Kilroy Realty Corp.'s proposed revamp of the San Francisco Flower Mart just got a lot bigger, expanding from 1.5 million square feet to 2.1 million square feet after the purchase of a new adjacent site.

The new deal will allow for the inclusion of a "market hall" and will encompass the 1.75-acre property at 620 Brannan St., which Kilroy bought on Friday. The site sold for $31 million in cash and $56 million in stock from the Zappettini family, which has owned the property since the 1950s, according to the San Francisco Chronicle, which first reported the deal. Kilroy had already assembled 5.2 acres of land on the site from three different owners. Now, the $1.5 billion project will cover an entire city block.

The new deal means that Kilroy (NYSE: KRC) now owns seven acres of one of the biggest commercial developments currently being rezoned under the Central SoMa plan. The project is in a prime location: only one block from the Fourth and Brannan stop of the future Central Subway.

John Zappettini said his family had spent almost a decade working on redeveloping the property, adding the deal now allows Zappettini Properties to become a limited partner with Kilroy Realty. When developed, the Flower Mart will be second in size only to the Embarcadero Center.

“We are very pleased to be able to play a role in the Flower Mart’s future with the addition of our property,” Zappettini said in a statement.

The new addition will add 600,000 square feet, with a mixed allocation of retail and and office space. "We are working through the conceptual design process on the combined site, so many of the variables are in flux but as you can imagine it's predominately office," said Mike Sanford, Kilroy Realty's executive vice president of Northern California. He said the additional development wouldn't affect the project's timing. The project will require planning approval, office space allocation under the city's Prop M ordinance and finalization of the the Central SoMa plan.

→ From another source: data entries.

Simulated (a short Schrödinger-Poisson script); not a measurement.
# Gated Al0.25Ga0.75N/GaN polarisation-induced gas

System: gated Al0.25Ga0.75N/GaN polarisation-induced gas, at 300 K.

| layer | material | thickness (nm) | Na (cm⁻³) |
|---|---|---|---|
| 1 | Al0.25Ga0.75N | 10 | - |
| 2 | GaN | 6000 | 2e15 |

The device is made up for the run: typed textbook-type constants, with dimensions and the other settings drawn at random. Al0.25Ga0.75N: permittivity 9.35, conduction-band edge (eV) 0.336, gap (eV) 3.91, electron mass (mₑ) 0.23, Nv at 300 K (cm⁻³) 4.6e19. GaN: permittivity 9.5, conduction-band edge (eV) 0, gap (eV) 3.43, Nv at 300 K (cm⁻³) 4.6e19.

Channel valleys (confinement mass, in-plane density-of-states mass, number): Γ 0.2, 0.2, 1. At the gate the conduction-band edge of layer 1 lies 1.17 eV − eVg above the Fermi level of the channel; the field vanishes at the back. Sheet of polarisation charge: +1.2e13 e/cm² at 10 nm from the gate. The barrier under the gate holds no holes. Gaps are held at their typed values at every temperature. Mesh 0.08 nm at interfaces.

The flower mart on the site has 55 vendors employing 350 workers serving more than 4,000 florists, restaurants, hotels, caterers, party planners and others. The site has a fraught history: In 2014, a group of vendors, wholesalers and vendors pushed to have the redevelopment of the market at Sixth and Brannan put on the ballot, hoping to prohibit developers from rezoning the area. That disagreement eventually ended in a truce for the development. Under the deal, Kilroy plans to spend more than $80 million to build a new flower mart where rents will would remain “affordable” to vendors over decades.